In c/c++ there is a major issue which is responsible for a significant proportion of all software security and stability problems. The bullshit integer model: for each operator of an expression its operands are first promoted to integer and then a common type is chosen by taking the larger of the the two operands, if the types differ by signed-ness then unsigned is selected. The resultant output is of this type also.
If for example one where to add two integers together then they would remain as integer type and the result type would be integer also. When one adds together two integers and attempts to force the result back into another integer then overflow is possible. Now one might think that this is reasonable, and it is if you perform a simple expression and assign the result back into an integer but for more complex situations then it becomes a problem.
Examples:
int average(int a, int b) { return (a + b) / 2; }
s64 add64(s32 a, s32 b) { return a + b; }
Both of these will return the wrong results in some cases due to intermediate overflow. I consider this to be total horse shit. The c/c++ integer promotion rules make this even worse due to inconsistency. Why should s32 add32(s16 a, s16 b) { return a + b; } work when the above add64 does not, total bullshit.
Bounds checking:
The most significant area where the integer model really sucks is bounds checking. When parsing data structures loaded into memory its nearly impossible to correctly check for out of bound lengths or offsets. Its so difficult that in many cases one will not even bother, nobody wants to spend thrice as long writing bound checks as actually writing useful code. Even if you managed to write functional bounds checks they look so horrifically ugly and unmaintainable it makes you wish you had not even bothered.
Now of course one cannot go changing the integer model of the language that would probably break so many things (I would still consider doing so because the existing model sucks to bad). What we need is a way to tell the compiler to stop being retarded and do the right thing, perform the intermediate computation at significant width to get the mathematically correct result. This is really not that difficult for most expressions, double width would prevent overflow in most cases, and for the case of bounds checking, just checking the carry flag would suffice.
The solution:
I propose a new piece of syntax, a special pseudo function we shall call ‘X’ for now, any code placed as the argument to ‘X’ will be computed at a precision sufficient to return the mathematically correct result. With this new language feature performing bounds checking or other things which might overflow becomes trivial.
The previous examples would simply be rewritten as.

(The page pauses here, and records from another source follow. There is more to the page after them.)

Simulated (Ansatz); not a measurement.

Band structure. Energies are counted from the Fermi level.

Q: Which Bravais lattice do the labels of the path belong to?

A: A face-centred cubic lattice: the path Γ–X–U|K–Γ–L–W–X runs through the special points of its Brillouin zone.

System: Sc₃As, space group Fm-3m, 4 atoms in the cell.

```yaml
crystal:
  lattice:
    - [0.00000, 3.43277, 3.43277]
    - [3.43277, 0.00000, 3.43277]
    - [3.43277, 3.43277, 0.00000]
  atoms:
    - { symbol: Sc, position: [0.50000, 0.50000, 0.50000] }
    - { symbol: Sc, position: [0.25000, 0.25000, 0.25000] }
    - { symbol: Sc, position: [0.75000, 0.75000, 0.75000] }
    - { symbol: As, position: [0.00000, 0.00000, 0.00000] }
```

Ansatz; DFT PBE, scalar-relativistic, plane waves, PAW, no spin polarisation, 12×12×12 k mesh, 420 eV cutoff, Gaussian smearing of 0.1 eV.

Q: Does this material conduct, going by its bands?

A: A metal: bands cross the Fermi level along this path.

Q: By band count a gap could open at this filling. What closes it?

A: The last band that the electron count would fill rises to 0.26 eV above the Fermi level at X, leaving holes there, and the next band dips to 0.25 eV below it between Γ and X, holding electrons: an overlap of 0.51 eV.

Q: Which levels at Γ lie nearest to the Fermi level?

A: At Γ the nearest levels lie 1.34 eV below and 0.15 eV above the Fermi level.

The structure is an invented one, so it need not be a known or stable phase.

int average(int a, int b) { return X((a + b) / 2); }
s64 add64(s32 a, s32 b) { return X(a + b); }
Is it is really so much to ask to get a feature like this, it would be more useful than anything else they come up with in the last 10 years. But of course they would never consider actually adding something useful, they just endlessly masturbate over some weird useless ‘type safety’ bullshit that has no real world use.
Performing range checks is so profoundly difficult due to intermediate overflow that most programmers get it wrong, or do not even bother.